A Christmas Carol – Charles Dickens (illus. Quentin Blake)
I’ve only read one other Dickens’ (Great Expectations). I bought this illustrated hard cover for a good price as I like Quentin Blake’s illustrations, and I thought it would be a little more interesting for the children, and that they may pick it up sometime.
But in the end I actually listened to A Christmas Carol narrated by Antonia Bath. It was my first audiobook and I really enjoyed it. The narrator had a pleasant voice and accent; she read the story with expression and emotion. It still doesn’t feel the same as reading it for myself, because I didn’t see the words, so it felt like an entirely different experience.
“Oh! but he was a tight-fisted hand at the grindstone, Scrooge! A squeezing, wrenching, grasping, scraping, clutching, covetous, old sinner! Hard and sharp as flint, from which no steel had ever struck out generous fire; secret, and self-contained, and solitary as an oyster. The cold within him froze his old features, nipped his pointed nose, shrivelled his cheek, stiffened his gait; made his eyes red, his thin lips blue; and spoke out shrewdly in his grating voice. A frosty rime was on his head, and on his eyebrows, and his wiry chin. He carried his own low temperature always about with him; his iced his office in the dog-days; and didn’t thaw it one degree at Christmas.”
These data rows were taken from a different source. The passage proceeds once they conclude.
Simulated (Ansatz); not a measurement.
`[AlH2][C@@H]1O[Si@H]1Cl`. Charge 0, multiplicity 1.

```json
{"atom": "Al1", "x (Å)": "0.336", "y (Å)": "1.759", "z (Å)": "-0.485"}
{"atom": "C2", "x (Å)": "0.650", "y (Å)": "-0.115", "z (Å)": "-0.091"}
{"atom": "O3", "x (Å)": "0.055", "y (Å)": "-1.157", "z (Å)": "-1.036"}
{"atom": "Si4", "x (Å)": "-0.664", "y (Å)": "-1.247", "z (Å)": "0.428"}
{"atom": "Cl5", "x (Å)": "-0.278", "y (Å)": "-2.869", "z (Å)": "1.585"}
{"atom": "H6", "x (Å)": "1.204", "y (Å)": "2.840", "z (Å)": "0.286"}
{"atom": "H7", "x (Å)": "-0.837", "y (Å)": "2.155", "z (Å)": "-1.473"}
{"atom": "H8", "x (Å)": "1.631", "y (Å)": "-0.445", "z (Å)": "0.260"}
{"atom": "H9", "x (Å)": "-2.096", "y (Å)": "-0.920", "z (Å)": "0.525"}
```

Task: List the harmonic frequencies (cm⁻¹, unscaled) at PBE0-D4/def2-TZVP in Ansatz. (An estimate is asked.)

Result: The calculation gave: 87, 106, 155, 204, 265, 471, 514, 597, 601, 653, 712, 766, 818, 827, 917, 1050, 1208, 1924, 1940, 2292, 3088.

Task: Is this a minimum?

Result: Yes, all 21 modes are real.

How cleverly and precisely does Dickens write a character? I loved this book. Scrooge is visited by the Spirits of Christmas Past, Present and Future, who reveal to him truths about himself, which dramatically alter his outlook on life. By the end of the tale, he is transformed.
“Really, for a man who had been out of practice for so many years, it was a splendid laugh, a most illustrious laugh. The father of a long, long line of brilliant laughs.”
So, yes a happy ending. I needed a happy ending.